Search code examples
pythonmachine-learningscikit-learndata-fitting

What does fit() exactly does here?


Well, basically i want to know what does the fit() function does in general, but especially in the pieces of code down there.

Im taking the Machine Learning A-Z Course because im pretty new to Machine Learning (i just started). I know some basic conceptual terms, but not the technical part.

CODE1:

from sklearn.impute import SimpleImputer

missingvalues = SimpleImputer(missing_values = np.nan, strategy = 'mean', verbose = 0) 

missingvalues = missingvalues.fit(X[:, 1:3])

X[:, 1:3] = missingvalues.transform(X[:, 1:3])

Some other example where I still have the doubt

CODE 2:

from sklearn.preprocessing import StandardScaler
sc_X = StandardScaler()
print(sc_X)
X_train = sc_X.fit_transform(X_train)
print(X_train)
X_test = sc_X.transform(X_test)

I think that if I know like the general use for this function and what exactly does in general, I'll be good to go. But certaily I'd like to know what is doing on that code


Solution

  • Here is also a nice check-up possibility: https://scikit-learn.org/stable/tutorial/basic/tutorial.html

    The fit-method is always to learn something in machine learning.

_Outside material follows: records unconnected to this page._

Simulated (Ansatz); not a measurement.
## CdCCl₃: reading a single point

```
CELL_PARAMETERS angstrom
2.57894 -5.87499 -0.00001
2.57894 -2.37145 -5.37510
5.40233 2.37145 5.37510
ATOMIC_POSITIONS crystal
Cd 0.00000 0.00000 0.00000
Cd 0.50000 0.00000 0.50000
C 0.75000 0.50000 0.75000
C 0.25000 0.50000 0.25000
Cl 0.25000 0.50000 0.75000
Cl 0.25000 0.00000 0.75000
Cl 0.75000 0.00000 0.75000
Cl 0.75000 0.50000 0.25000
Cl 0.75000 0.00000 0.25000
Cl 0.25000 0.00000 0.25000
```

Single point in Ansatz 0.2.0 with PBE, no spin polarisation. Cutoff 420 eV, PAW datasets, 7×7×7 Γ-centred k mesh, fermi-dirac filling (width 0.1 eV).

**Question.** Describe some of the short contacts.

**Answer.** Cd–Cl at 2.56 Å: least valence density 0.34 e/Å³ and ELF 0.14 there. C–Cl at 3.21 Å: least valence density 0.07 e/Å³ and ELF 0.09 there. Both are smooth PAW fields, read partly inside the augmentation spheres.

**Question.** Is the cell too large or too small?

    You normally have the following steps:

    1. Seperate your data into two/three datasets
    2. Pick one part of your data to learn/train something (normally X_train) with fit
    3. Use the learned algorithm you predict something to unseen data (normally X_test) with predict

    In your first example: missingvalues.fit(X[:, 1:3]) You are training SimpleImputerbased on your data Xwhere you are only using column 1,2,3, with transform you used this training to overwrite this data.

    In your second example: You are training StandardScalerwith X_trainand are using this training for both datasets X_train, X_test, the StandardScaler learnes from X_trainthat means if he learned that 10 has to be converted to 2, he will convert 10 to 2 in both sets X_train, X_test.